Replies are listed 'Best First'.
•Re: TexQL - SQL queries on text files
by merlyn (Sage) on Mar 29, 2004 at 13:09 UTC
      If I understand it correctly, DBD::AnyData provides SQL access to a number of specific formats.

      What I find useful with TexQL is the ability to specify the format of the text at use-time. So it's basically a usable front-end to a parser/loader for SQLite.

      Could you please elaborate a bit on in what way I could have used/reused DBD::AnyData to do this?

        Your program could easily be re-written as a front-end to DBD::AnyData which would allow it to operate on FixedLength, XML, CSV (with any record and field separators, with alternate delimiters and escape characters, etc), and many other formats. This would not only allow you to use many other input formats, but you could also have an output flag that would allow you to dump the results to any of those formats or to any DBI database, not limited to SQLite as yours is. If all the user wants is the results of the query, with DBD::AnyData as a backend, everything would happen in memory without creating an intermediate database on disk as your script does.

        If you want to submit a patch, I'd be glad to include it (with credit natch) in DBD::AnyData (I'm its author), or it could be a standalone. Either way, holler if you need AnyData to do something it doesn't currently.

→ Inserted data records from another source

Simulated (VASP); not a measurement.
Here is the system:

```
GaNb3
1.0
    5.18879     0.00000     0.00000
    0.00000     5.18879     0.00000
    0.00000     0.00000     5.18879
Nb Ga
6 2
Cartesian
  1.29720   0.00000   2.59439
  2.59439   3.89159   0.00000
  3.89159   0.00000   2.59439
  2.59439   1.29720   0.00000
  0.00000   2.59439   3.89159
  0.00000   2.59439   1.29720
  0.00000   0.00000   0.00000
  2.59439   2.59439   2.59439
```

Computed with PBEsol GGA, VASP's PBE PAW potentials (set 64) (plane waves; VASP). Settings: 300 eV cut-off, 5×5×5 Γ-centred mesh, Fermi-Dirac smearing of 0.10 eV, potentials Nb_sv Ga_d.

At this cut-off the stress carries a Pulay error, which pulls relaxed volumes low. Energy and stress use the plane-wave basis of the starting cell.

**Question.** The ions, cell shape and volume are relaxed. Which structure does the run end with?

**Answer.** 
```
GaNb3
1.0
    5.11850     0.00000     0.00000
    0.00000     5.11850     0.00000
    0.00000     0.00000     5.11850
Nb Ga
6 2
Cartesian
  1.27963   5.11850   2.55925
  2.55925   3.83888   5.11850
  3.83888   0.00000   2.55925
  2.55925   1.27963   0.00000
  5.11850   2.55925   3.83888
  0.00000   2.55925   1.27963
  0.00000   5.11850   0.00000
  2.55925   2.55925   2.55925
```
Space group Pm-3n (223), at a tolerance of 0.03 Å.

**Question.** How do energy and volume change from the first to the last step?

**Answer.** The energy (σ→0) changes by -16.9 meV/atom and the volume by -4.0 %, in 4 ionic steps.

      That's a useless use of cat.

      This might be true if you're tight on CPU cycles. But in the evaluation process of the "correct" cmdline, I often exchange another filter with just "cat" for a quick check. You could argue that I could use "< some_random_file" instead, but on the beginning of a command line it's likely that I use the wrong angle bracket :-/ (It is far less likely on the end of a command line)